Coro’s Blog: On Purpose

Excessive executive compensation not sustainable for companies – or society

Published on July 17, 2012

Pop quiz: In 2010 the average Canadian CEO compensation package was how many times larger than that of an average entry-level employee?

▢ 5   ▢ 25   ▢ 85   ▢ 100   ▢ More

Answer: Read on.

In my last post I talked about using a few carrots in compensation schemes to encourage CEO action on corporate sustainability objectives.

Today I alert you to another compensation issue that boards must address: excessive executive compensation and its role in the growing gap between rich and poor.

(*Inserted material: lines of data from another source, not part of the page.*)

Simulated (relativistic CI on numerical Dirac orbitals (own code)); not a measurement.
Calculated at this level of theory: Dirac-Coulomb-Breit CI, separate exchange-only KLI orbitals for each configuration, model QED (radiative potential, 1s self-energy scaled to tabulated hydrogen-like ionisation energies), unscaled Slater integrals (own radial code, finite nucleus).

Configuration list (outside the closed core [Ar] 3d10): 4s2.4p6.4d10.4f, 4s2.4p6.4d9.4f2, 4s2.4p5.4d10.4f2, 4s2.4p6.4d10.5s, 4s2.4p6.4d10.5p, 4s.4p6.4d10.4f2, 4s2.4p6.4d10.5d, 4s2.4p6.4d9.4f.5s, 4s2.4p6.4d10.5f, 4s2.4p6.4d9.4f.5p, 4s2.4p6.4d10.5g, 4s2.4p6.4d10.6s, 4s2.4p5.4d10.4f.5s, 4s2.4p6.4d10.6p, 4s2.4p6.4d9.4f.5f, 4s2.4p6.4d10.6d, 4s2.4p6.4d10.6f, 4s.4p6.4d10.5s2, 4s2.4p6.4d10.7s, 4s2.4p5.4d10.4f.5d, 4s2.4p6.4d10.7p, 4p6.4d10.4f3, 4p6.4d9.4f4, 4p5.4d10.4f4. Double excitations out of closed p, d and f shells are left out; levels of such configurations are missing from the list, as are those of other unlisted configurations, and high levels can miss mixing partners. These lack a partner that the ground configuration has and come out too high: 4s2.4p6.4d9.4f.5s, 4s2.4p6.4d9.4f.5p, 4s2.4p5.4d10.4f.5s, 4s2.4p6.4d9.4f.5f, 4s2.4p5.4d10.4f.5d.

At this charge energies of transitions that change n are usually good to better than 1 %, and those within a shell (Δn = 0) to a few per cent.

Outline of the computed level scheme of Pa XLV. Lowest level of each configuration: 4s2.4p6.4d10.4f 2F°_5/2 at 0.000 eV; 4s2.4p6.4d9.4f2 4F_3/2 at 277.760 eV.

Here’s a reality check from Richard Wilkinson, a leading international researcher on the societal benefits of income equality,

“In societies where income differences between rich and poor are smaller, the statistics show that community life is stronger and more people feel they can trust others. There is also less violence – including lower homicide rates; health tends to be better and life expectancy is higher. In fact most of the problems related to relative deprivation are reduced; prison populations are smaller, teenage birth rates are lower, maths and literacy scores tend to be higher, and there is less obesity.”

It makes sense that companies that are interested in modeling social responsibility and promoting healthy communities may want to consider their role in reducing income inequality. From a corporate risk perspective, the widening income gap could be a future liability for a company that gets its license to operate from society. The growing divide between the rich and poor leads not only to community dysfunction, but also to global unrest. Companies likely seed this problem through excessive executive compensation. Companies and their boards need to understand the long-term ramifications to see how their compensation philosophy could undermine social cohesion.

Companies interested in the future prosperity of society and healthy communities and are serious about advancing global sustainability need to consider family-supporting living-wage policies. In 2011, Vancity became the largest organization in Canada to adopt a living wage policy and joined a growing number of employers to be certified under Greater Vancouver’s Living Wage Employer Program. These companies recognize the social and economic benefits of paying a living wage.

Vancity also tracks and reports the ratio of CEO to entry-level employee compensation. In 2011 the Vancity CEO salary was 25 times that of an entry-level worker. (If you checked this box in the pop quiz, sorry you’re wrong. Keep reading. )

Vancity is a leader on these fronts, but not representative of the norm. Here’s the current reality in Canada.

The Canadian Centre for Policy Alternatives (CCPA) recently published a study of the 100 highest paid CEOs of Canadian companies listed in the TSX Index. It reported that the total average compensation was $8.38 million in 2010, representing a 27 per cent increase over the average $6.6 million they received in 2009. This compares to the average weekly wage of full-time Canadian workers at $44,366 in 2010. This means that in 2010, the average CEO pay was 149 times that of the average Canadian worker. (That’s your pop-quiz answer.) That’s a significant jump from 1995 when the average pay of Canada’s highest-paid 50 CEOs was $2.7 million, 85 times the pay of the average worker. To add insult to injury, between September 2010 and September 2011 average weekly earnings in Canada rose by only 1.1 per cent compared to the 27 per cent increase for corporate CEOs.

But who has the power to reverse this trend?

One solution is shareholder action. To address this growing excess, corporate governance and sustainable investment professionals call for a “Say on Pay” that enables shareholders to vote on how much executives should be compensated. One survey shows that 81 reporting issuers in Canada including the major banks have, or plan to adopt Say-on-Pay advisory votes. They represent approximately seven per cent of Canadian listed issuers. In 2012 Air Canada’s board approved a Say-on-Pay policy and QLT Inc., a biotech company based in Vancouver, became the first Canadian company to lose its non-binding advisory pay vote in which shareholders voted 58 per cent against its compensation program.

The Canadian Coalition for Good Governance, an organization that represents institutional shareholders and asset managers, advocates for the adoption of Say-on-Pay votes by Canadian companies. In a 2011 study it showed that 44 of the companies in the S&P/TSX Composite Index, or 19 per cent, had adopted Say-on-Pay votes. Shareholder Association for Research and Education (SHARE) tracks the companies that have adopted Say-on-Pay policies.

The jury is still out on the impact of shareholder “Say on Pay” in Canada but meanwhile the compensation gap continues to increase. When a CEO makes 149 times more than the average worker, we should at least understand why that pay is merited, how that individual creates value in the business and how that business contributes to a healthy society.